# A tough definite integral

• Nov 13th 2010, 08:22 PM
Crescent
A tough definite integral
Is there any elementary reasoning to get $\displaystyle \displaystyle\int^1_0 \sqrt{x(1-x)}\ dx = \pi/8$? The actual antiderivative is too long, and I don't think computing it is the right approach for the question I am working on. Could there be a polar coordinate transformation? Since the answer has a $\displaystyle \pi$ in it. I just need a tiny hint, thanks.
• Nov 13th 2010, 08:27 PM
Drexel28
Quote:

Originally Posted by Crescent
Is there any elementary reasoning to get $\displaystyle \displaystyle\int^1_0 \sqrt{x(1-x)}\ dx = \pi/8$? The actual antiderivative is too long, and I don't think computing it is the right approach for the question I am working on. Could there be a polar coordinate transformation? Since the answer has a $\displaystyle \pi$ in it. I just need a tiny hint, thanks.

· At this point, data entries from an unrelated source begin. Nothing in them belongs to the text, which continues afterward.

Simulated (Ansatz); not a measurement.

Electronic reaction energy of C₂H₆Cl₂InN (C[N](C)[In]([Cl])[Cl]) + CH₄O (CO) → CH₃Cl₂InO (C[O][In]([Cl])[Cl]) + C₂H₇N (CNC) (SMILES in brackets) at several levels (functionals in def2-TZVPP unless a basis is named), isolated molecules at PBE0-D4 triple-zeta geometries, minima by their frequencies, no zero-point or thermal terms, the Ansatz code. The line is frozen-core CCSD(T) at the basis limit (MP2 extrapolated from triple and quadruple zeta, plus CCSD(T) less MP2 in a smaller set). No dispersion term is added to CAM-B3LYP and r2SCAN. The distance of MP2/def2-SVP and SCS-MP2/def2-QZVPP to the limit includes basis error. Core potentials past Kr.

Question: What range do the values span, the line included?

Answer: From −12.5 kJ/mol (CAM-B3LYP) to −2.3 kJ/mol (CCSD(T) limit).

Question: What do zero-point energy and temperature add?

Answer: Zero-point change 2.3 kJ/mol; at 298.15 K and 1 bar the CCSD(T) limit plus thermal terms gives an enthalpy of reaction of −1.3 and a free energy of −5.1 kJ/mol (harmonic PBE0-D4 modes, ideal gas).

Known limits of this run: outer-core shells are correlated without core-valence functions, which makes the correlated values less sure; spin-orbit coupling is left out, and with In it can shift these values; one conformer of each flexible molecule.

Note that $\displaystyle \displaystyle \int_0^1\sqrt{x(1-x)}dx=\frac{1}{2}\int_{-1}^{1}\sqrt{\left(x-\frac{1}{2}\right)^2-\frac{1}{2^2}}dx$, trying interpreting this geometrically as the area of a common shape.
• Nov 13th 2010, 09:11 PM
Crescent
Quote:

Originally Posted by Drexel28
Note that $\displaystyle \displaystyle \int_0^1\sqrt{x(1-x)}dx=\frac{1}{2}\int_{-1}^{1}\sqrt{\left(x-\frac{1}{2}\right)^2-\frac{1}{2^2}}dx$, trying interpreting this geometrically as the area of a common shape.

Thanks for the hint! I used the result that $\displaystyle \sqrt{x(1-x)}=\sqrt{-(x-\frac{1}{2})^2+\frac{1}{4}}$ and the square root of parabola with negative leading coefficient and maximum point of positive coordinates is an ellipse (circle in this case) to get the result, that seems more intuitive to me.
• Nov 13th 2010, 09:17 PM
Drexel28
Quote:

Originally Posted by Crescent
Thanks for the hint! I used the result that $\displaystyle \sqrt{x(1-x)}=\sqrt{-(x-\frac{1}{2})^2+\frac{1}{4}}$ and the square root of parabola with negative leading coefficient and maximum point of positive coordinates is an ellipse (circle in this case) to get the result, that seems more intuitive to me.

Correct! So you can (sorry for forgetting the negative) realize this integral as the area of a semi-circle.
• Nov 13th 2010, 10:00 PM
Hardwork
Does the fact that the integrand has the same value for both limits not help at all? (Thinking)

$\displaystyle \displaystyle \sqrt{x(1-x)}\bigg|_{x=0} = \sqrt{x(1-x)}\bigg|_{x=1}$ ... it's probably just a useless observation.
• Nov 14th 2010, 05:50 AM
HallsofIvy
It tells you the graph is symmetric about x= 1/2. (It is, of course, a circle).
• Nov 14th 2010, 01:23 PM
sushant1221
since i am newbie to this forum so it will take sometime to write $\displaystyle \displaystyle \sqrt{x(1-x)}\bigg|_{x=0} = \sqrt{x(1-x)}\bigg|_{x=1}$ in this style but it is very easy if u take polar coordinates........ just take $\displaystyle x=\sin^2 \theta$ and solve it u will get limit as lower limit=0 and upper limit = $\displaystyle \pi/2$.
• Nov 14th 2010, 01:43 PM
Drexel28
Quote:

Originally Posted by sushant1221
since i am newbie to this forum so it will take sometime to write $\displaystyle \displaystyle \sqrt{x(1-x)}\bigg|_{x=0} = \sqrt{x(1-x)}\bigg|_{x=1}$ in this style but it is very easy if u take polar coordinates........ just take $\displaystyle x=\sin^2 \theta$ and solve it u will get limit as lower limit=0 and upper limit = $\displaystyle \pi/2$.

You can definitely parameterize this integral with polar, but in essence what I said just skips the parameterization seeing what it will be.
• Nov 14th 2010, 02:14 PM
sushant1221
• Nov 14th 2010, 02:15 PM
Drexel28
That's correct, although I think Wallis's formula is a little overkill haha.